Michael Chow aka Zhou Yinghua: Voice for My Father is a perfect fit for the Warhol | Pittsburgh City Paper

Michael Chow aka Zhou Yinghua: Voice for My Father is a perfect fit for the Warhol

The paintings grapple with the feelings of rupture common among exiles

“Under the Clear Sky,” a mixed-media painting by Michael Chow
“Under the Clear Sky,” a mixed-media painting by Michael Chow

Seems like just about everyone is a multi-hyphenate these days. Whether you brand yourself as an actor/director/musician or artist/filmmaker/vintner or barista/poet/furniture-maker, clearly one talent is no longer adequate. It used to be that mostly only creative types had composite careers, sometimes to support themselves in their artistic endeavors and sometimes, as Primo Levi explained in an interview with Philip Roth, to keep “in touch with the world of real things.”
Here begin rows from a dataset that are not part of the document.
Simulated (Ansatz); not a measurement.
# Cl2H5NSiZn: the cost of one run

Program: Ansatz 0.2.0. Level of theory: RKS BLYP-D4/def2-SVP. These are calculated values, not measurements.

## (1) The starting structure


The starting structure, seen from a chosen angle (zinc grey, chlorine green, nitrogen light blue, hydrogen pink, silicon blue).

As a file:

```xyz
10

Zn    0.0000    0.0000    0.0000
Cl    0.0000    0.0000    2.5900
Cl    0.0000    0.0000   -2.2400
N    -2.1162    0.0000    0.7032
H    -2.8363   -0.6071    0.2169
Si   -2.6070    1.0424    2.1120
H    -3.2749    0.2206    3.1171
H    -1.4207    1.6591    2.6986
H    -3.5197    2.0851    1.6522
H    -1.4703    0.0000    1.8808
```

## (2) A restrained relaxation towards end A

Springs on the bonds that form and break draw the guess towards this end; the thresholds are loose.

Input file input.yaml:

Generally it’s the economy that dictates the need for multiple jobs, but it is also quite the trend. For celebrities, in particular, it offers both diversified revenue and a certain cachet. There are actors, musicians and directors who are also visual artists and visual artists who are also film directors. Some of them are enviously proficient at their multiple crafts. But others, no doubt, are lauded simply because they already have some kind of recognition.

There is probably no better place to contemplate this than at The Andy Warhol Museum. Was there anyone more adept at documenting and cultivating fame and celebrity in multiple platforms? And who among his coterie were truly talented and who were either just ambitious or just plain famous for being famous?

Hence, the exhibition Michael Chow aka Zhou Yinghua: Voice for My Father, is a perfect fit for the Warhol. First shown at the Ullens Center for Contemporary Art, Beijing, and then the Power Station of Art, Shanghai, the exhibition is Chow’s first solo show in the U.S. since he began painting again after a 50-year hiatus as a successful celebrity restaurateur. Like Warhol, Chow’s personal story is mythic and he has cultivated a persona that is inseparable from his brand.

As a friend and patron to many artists, Chow amassed a collection of portraits of himself. One by Warhol from 1984, a black-and-white silkscreen diptych, sits at the entrance to the exhibition. Designed in three parts, the exhibition includes a section of portraits of Chow by several other artists including Julian Schnabel, Jean-Michel Basquiat, Keith Haring, Peter Blake and Ed Ruscha. The other two parts are large-scale paintings by Chow in dialogue with 111 vintage photographs of his father, Zhou Xinfang, a grand master of Beijing Opera who performed and also took on roles as director, screenwriter and theater manager over his 60-year career.

Chow led a cultured and pampered life in Shanghai before his parents sent him to boarding school in England, at the age of 12. He never saw his father again because despite his celebrity in China, Zhou was imprisoned in 1968 during the Cultural Revolution and remained under house arrest until his death, in 1975.

The exhibition is a tribute and a gift from son to father, and it is impossible to appreciate it without an understanding of their remarkable stories. In her catalogue essay, Christina Yu Yu writes, “While it is tempting to investigate the psychological causes of this unusual phenomenon — the late blooming — we would be ill-advised to do so, as Michael Chow is very much in charge of this effusion of challenging paintings.” But there is no way to avoid a bit of psychoanalysis. In 2012, after a nudge from his friend Jeffrey Deitch, the art-dealer and one-time director of the Museum of Contemporary Art, Los Angeles, Chow began painting again, “obsessively,” according to an interview with his wife Eva. Like his restaurants, the paintings play out as a latent quest for paternal approval born of the trauma of separation. In wall text, Chow explains: “My whole life has been trying to create something that could recreate the extraordinary world I knew as a child. And I have done all of this in order to prove to my father that it could be done.”

And much like his restaurants, his paintings, all abstracts, are a mélange of orchestrated theatrics. Pretty much anything you can imagine has found its way onto his out-sized canvases — burnt plastic wrap, gold foil, money, rubber gloves, sponges, leaves, tires and even raw eggs share frenetic space with pours, washes, and drips of mostly white house paint. The paintings combine aspects of East and West and grapple with the feelings of rupture common among exiles. In conversation with his father’s photographs they speak of loss, mourning and death, but they also celebrate the creative collage that is his life, the pain and the joy.

Surrounded by creativity at an early age, Chow had the uncanny ability to be at the epicenter of art, fashion, film and celebrity in London in the 1960s, and then later in Los Angeles and New York. In the process he became famous for being famous among the famous, and over the decades he soaked it in and poured it back into a painting career cut short in 1962.